Call it a spark of genius from the part of Apple. But undoubtedly, the iPad has certainly awaken an otherwise sleeping e-book and tablet market.According to a recent Boston Consulting Group Study which showed that more than half of surveyed consumers plan to buy an iPad, Kindle or similar device in the next three years. More important than that is the findings that these consumers appear willing to pay for content to be consumed on those devices.
The survey was conduced to nearly 13,000 consumers in 14 countries including India, China, Germany, United Kingdom and the United States. The study found out that 28% of these respondents and 51% of those familiar with this devices plan to purchase them within the next few year. In three years time, 49% of the respondents and 73% of those familiar with them are also planning on a purchase.
What do these figures tell us? Well, if these numbers are to push through, e-readers and tablets would soon established themselves as another category of consumer products in the likes of TVs, PCs and mobile phones.
Another positive impact would be injecting fresh hope to the otherwise dying publishing industry.
John Rose, the global leader of BCG’s Media Practice said:
“The survey suggests that e-readers and tablets are not a niche product for early adopters but could become the MP3 players of this decade. Grandmothers will soon be carrying them around.”

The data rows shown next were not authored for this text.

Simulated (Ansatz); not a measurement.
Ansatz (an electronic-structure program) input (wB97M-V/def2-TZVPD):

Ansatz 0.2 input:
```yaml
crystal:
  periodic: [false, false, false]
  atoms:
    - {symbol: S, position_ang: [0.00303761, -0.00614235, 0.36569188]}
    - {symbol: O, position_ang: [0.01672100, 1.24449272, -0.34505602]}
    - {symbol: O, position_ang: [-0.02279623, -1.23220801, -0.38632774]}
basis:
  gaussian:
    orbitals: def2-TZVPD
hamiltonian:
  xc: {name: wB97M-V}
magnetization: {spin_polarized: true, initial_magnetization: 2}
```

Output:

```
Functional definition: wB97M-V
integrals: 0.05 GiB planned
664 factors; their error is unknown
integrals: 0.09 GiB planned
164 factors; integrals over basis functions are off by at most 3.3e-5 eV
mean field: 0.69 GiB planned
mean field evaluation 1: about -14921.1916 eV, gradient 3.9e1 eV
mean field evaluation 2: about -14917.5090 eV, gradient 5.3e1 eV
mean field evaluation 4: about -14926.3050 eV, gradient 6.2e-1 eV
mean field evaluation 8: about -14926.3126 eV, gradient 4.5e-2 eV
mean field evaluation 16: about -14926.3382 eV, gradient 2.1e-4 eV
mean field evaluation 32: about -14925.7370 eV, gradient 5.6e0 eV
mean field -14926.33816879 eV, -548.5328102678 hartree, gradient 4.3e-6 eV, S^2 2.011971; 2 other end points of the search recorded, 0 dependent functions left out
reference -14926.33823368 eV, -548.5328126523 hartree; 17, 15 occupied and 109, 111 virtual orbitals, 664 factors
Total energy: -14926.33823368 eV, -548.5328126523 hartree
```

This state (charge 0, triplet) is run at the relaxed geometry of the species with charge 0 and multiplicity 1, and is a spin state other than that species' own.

There is one catch though. For e-readers and tablets, such as the Kindle and iPad to succeed in infiltrating the consumer market, a significant price drop should happen. Right now, the Kindle, iPad and other tablets and e-readers are relatively priced similar to other established consumer electronics products. Considering that their features are limited as compared to a traditional computing machine, price should naturally be cheaper.
Hopefully, both the Amazon and Apple folks are reading this or would get hold of the BCG Report.